Re: CASSANDRA-12888: Streaming and MVs

2016-12-07 Thread Benjamin Roth
Hi Paolo,

First of all thanks for your review!

I had the same concerns as you but I thought it is beeing handled correctly
(which does in some situations) but I found one that creates the
inconsistencies you mentioned. That is kind of split brain syndrom, when
multiple nodes fail between repairs. See here: https://cl.ly/3t0X1c0q1L1h.

I am not happy about it but I support your decision. We should then add
another dtest to test this scenario as existing dtests don't.

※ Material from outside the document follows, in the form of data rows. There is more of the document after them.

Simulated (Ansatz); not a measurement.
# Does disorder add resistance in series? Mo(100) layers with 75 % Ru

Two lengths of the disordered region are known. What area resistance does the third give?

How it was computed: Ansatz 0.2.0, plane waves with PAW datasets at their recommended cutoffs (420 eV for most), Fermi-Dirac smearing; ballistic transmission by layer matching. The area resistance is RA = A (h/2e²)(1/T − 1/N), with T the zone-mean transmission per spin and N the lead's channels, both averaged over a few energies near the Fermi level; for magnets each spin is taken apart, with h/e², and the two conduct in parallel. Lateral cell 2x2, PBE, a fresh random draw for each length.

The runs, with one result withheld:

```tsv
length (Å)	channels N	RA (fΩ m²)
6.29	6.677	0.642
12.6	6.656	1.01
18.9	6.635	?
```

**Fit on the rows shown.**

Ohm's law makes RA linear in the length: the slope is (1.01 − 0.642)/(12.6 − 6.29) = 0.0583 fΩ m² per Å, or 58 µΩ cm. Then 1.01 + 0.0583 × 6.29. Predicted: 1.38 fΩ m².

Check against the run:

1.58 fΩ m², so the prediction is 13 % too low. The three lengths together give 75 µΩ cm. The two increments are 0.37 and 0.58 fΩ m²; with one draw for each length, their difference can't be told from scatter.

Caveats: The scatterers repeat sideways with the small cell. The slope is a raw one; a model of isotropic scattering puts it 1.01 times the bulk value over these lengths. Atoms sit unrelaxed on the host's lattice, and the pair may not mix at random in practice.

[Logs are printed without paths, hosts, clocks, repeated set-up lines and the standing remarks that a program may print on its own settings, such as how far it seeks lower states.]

Some issues unfortunately remain:
- 12888 is not resolved
- MV repairs may be still f slow. Imagine an inconsistency of a single
cell (also may be due to a validation race condition, see CASSANDRA-12991)
on a big partition. I had issues with reaper and a 30min timeout leading to
1000+ (yes!) consecutive repairs of a single subrange because it always
timed out and I recognized very late. When I deployed 12888 on my system,
this remaining subrange was repaired in a snap
- I guess rebuild works the same as repair and has to go through the write
path, right?

=> The MV repair may induce so much overhead that it is maybe cheaper to
kill and replace a inconsistent node than to repair it. But that may
introduce inconsistencies again. All in all it is not perfect. All this
does not really un-frustrate me a 100%.

Do you have any more thoughts?

Unfortunately I have very little time these days as my second child was
born on monday. So thanks for your support so far. Maybe I have some ideas
on this issues during the next days and I will work on that ticket probably
next week to come to a solution that is at least deployable. I'd also
appreciate your opinion on CASSANDRA-12991.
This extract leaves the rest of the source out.